ML Pipeline Components — Transformers

A transformer is a function object that maps (aka transforms) a DataFrame into another DataFrame (both called datasets).

transformer: DataFrame =[transform]=> DataFrame

Transformers prepare a dataset for an machine learning algorithm to work with. They are also very helpful to transform DataFrames in general (even outside the machine learning space).

Transformers are instances of org.apache.spark.ml.Transformer abstract class that offers transform family of methods:

transform(dataset: DataFrame): DataFrame
transform(dataset: DataFrame, paramMap: ParamMap): DataFrame
transform(dataset: DataFrame, firstParamPair: ParamPair[_], otherParamPairs: ParamPair[_]*): DataFrame

A Transformer is a PipelineStage and thus can be a part of a Pipeline.

A few available implementations of Transformer:

StopWordsRemover
Binarizer
SQLTransformer
VectorAssembler — a feature transformer that assembles (merges) multiple columns into a (feature) vector column.
UnaryTransformer
Model

See Custom UnaryTransformer section for a custom Transformer implementation.

StopWordsRemover

StopWordsRemover is a machine learning feature transformer that takes a string array column and outputs a string array column with all defined stop words removed. The transformer comes with a standard set of English stop words as default (that are the same as scikit-learn uses, i.e. from the Glasgow Information Retrieval Group).

Note	It works as if it were a UnaryTransformer but it has not been migrated to extend the class yet.

StopWordsRemover class belongs to org.apache.spark.ml.feature package.

import org.apache.spark.ml.feature.StopWordsRemover
val stopWords = new StopWordsRemover

It accepts the following parameters:

scala> println(stopWords.explainParams)
caseSensitive: whether to do case-sensitive comparison during filtering (default: false)
inputCol: input column name (undefined)
outputCol: output column name (default: stopWords_9c2c0fdd8a68__output)
stopWords: stop words (default: [Ljava.lang.String;@5dabe7c8)

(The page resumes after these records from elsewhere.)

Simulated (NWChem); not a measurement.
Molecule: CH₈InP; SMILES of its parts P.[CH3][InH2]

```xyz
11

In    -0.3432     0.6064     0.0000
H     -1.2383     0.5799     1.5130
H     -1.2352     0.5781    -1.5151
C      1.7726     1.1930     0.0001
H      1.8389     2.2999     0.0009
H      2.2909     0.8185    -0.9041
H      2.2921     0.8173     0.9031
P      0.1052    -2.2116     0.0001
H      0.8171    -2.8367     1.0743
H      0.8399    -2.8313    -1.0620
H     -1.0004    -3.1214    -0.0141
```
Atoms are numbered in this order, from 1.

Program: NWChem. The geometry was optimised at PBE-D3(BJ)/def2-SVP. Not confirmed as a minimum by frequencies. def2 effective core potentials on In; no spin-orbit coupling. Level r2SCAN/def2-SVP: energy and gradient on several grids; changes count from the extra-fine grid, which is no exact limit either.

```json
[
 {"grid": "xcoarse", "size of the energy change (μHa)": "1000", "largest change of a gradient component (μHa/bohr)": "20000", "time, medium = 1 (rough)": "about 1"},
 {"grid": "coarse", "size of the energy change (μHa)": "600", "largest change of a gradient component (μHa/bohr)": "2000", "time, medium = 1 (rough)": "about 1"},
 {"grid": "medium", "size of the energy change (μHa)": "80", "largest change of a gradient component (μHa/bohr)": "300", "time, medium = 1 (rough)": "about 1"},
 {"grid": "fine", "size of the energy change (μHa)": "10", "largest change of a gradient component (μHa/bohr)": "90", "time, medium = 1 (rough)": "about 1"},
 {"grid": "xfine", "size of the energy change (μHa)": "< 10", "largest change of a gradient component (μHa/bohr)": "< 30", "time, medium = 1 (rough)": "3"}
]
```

Note	`null` values from the input array are preserved unless adding `null` to `stopWords` explicitly.

import org.apache.spark.ml.feature.RegexTokenizer
val regexTok = new RegexTokenizer("regexTok")
  .setInputCol("text")
  .setPattern("\\W+")

import org.apache.spark.ml.feature.StopWordsRemover
val stopWords = new StopWordsRemover("stopWords")
  .setInputCol(regexTok.getOutputCol)

val df = Seq("please find it done (and empty)", "About to be rich!", "empty")
  .zipWithIndex
  .toDF("text", "id")

scala> stopWords.transform(regexTok.transform(df)).show(false)
+-------------------------------+---+------------------------------------+-----------------+
|text                           |id |regexTok__output                    |stopWords__output|
+-------------------------------+---+------------------------------------+-----------------+
|please find it done (and empty)|0  |[please, find, it, done, and, empty]|[]               |
|About to be rich!              |1  |[about, to, be, rich]               |[rich]           |
|empty                          |2  |[empty]                             |[]               |
+-------------------------------+---+------------------------------------+-----------------+

Binarizer

Binarizer is a Transformer that splits the values in the input column into two groups - "ones" for values larger than the threshold and "zeros" for the others.

It works with DataFrames with the input column of DoubleType or VectorUDT. The type of the result output column matches the type of the input column, i.e. DoubleType or VectorUDT.

import org.apache.spark.ml.feature.Binarizer
val bin = new Binarizer()
  .setInputCol("rating")
  .setOutputCol("label")
  .setThreshold(3.5)

scala> println(bin.explainParams)
inputCol: input column name (current: rating)
outputCol: output column name (default: binarizer_dd9710e2a831__output, current: label)
threshold: threshold used to binarize continuous features (default: 0.0, current: 3.5)

val doubles = Seq((0, 1d), (1, 1d), (2, 5d)).toDF("id", "rating")

scala> bin.transform(doubles).show
+---+------+-----+
| id|rating|label|
+---+------+-----+
|  0|   1.0|  0.0|
|  1|   1.0|  0.0|
|  2|   5.0|  1.0|
+---+------+-----+

import org.apache.spark.mllib.linalg.Vectors
val denseVec = Vectors.dense(Array(4.0, 0.4, 3.7, 1.5))
val vectors = Seq((0, denseVec)).toDF("id", "rating")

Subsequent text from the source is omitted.